The next day, when Bart LoPiccolo, regional director of sales for Sonus Faber's parent company, the McIntosh Group, and a coworker came to pack up the Aidas, they first asked to hear them. I obliged with the Ninth's final movement. I also played for them "Whole Lotta Love," from Bob Ludwig's now-famous 1969 cut of Led Zeppelin's II. Later, when John Atkinson arrived to do some measurements, I played him the Beethoven. Then the Aidas were gone.
Big, Bold, Beautiful Flagship
The revised Aida costs $130,000/pair, and pictures in a magazine or online don't well communicate its size or dramatic styling. It's big—5' 8" tall by 18.9" wide by 30.7" deep—and graceful looking, and in a modest-sized listening room a pair of them seem even larger, almost comically so for the space. I shot a video of their installation here and posted it to YouTube—where you can read the comments of skeptics who can't imagine that these speakers and my room could possibly work together.
Externally, the 364-lb, "3 and 2/3 way," multi-driver Aida is indistinguishable from the original, which was launched in 2011. It's available in Sonus Faber's new Wenge finish, in addition to the familiar Red. Both feature inlays of maple and glossy, hand-polished surfaces, and Sonus Faber's snazzy combination of black leather, gleaming metalwork, and their unique, top-to-bottom, stretchy stringy, licorice harp thing.
Inside, the Aida is entirely new, including the drivers, which have neodymium magnets and were designed by Sonus Faber, then built to their specifications.
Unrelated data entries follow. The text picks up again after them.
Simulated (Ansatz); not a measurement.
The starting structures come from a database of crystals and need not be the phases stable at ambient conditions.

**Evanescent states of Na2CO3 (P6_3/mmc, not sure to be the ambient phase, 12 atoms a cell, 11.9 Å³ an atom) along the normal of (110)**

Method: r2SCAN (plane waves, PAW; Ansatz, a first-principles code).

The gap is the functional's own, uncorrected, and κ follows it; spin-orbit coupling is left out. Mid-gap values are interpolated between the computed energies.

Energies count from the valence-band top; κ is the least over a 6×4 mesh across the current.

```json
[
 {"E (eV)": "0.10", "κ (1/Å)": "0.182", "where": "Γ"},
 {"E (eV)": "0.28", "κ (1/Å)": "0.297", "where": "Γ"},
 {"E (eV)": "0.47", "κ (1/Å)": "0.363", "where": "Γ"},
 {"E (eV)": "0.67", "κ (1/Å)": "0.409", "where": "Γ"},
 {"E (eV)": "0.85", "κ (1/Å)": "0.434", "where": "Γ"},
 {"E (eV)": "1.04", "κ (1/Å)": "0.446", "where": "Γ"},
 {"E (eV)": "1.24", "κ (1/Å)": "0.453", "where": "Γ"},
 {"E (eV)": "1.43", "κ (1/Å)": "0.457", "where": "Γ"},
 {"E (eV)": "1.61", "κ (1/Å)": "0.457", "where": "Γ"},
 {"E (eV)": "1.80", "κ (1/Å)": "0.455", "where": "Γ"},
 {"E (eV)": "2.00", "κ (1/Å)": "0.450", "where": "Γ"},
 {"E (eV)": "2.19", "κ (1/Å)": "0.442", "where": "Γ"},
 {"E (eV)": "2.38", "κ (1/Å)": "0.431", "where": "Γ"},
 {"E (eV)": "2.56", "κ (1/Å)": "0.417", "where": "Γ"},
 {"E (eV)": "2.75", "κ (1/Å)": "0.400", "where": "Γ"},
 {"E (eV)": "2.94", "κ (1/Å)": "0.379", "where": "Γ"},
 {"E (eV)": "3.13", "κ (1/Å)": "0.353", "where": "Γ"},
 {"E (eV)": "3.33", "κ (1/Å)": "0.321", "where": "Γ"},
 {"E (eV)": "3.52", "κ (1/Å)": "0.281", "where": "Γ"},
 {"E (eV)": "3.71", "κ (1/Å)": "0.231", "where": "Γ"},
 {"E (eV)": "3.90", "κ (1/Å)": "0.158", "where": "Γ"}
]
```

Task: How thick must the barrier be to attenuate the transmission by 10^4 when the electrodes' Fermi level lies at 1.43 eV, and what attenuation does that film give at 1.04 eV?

Some speaker makers—eg, Wilson Audio Specialties, YG Acoustics, Magico—seek to heroically eliminate cabinet colorations and resonances altogether. Sonus Faber has long advocated "tuning" their speaker cabinets by combining materials of different resonances. However, it's not accurate to say that SF views its loudspeakers as "musical instruments," though of course they're "tuned."
A photo on Sonus Faber's website shows an Aida II under construction. The inner cabinet is a curved structure of leather-clad wood in which at least five chambers are created by cross-braces, a few of them wedge-shaped to direct rear-radiated energy to the Aida's various ports. To those who use metal and composites to eliminate resonances, the Aida's innards probably look old-school—but the proof is in the listening and, to a lesser degree, the measuring.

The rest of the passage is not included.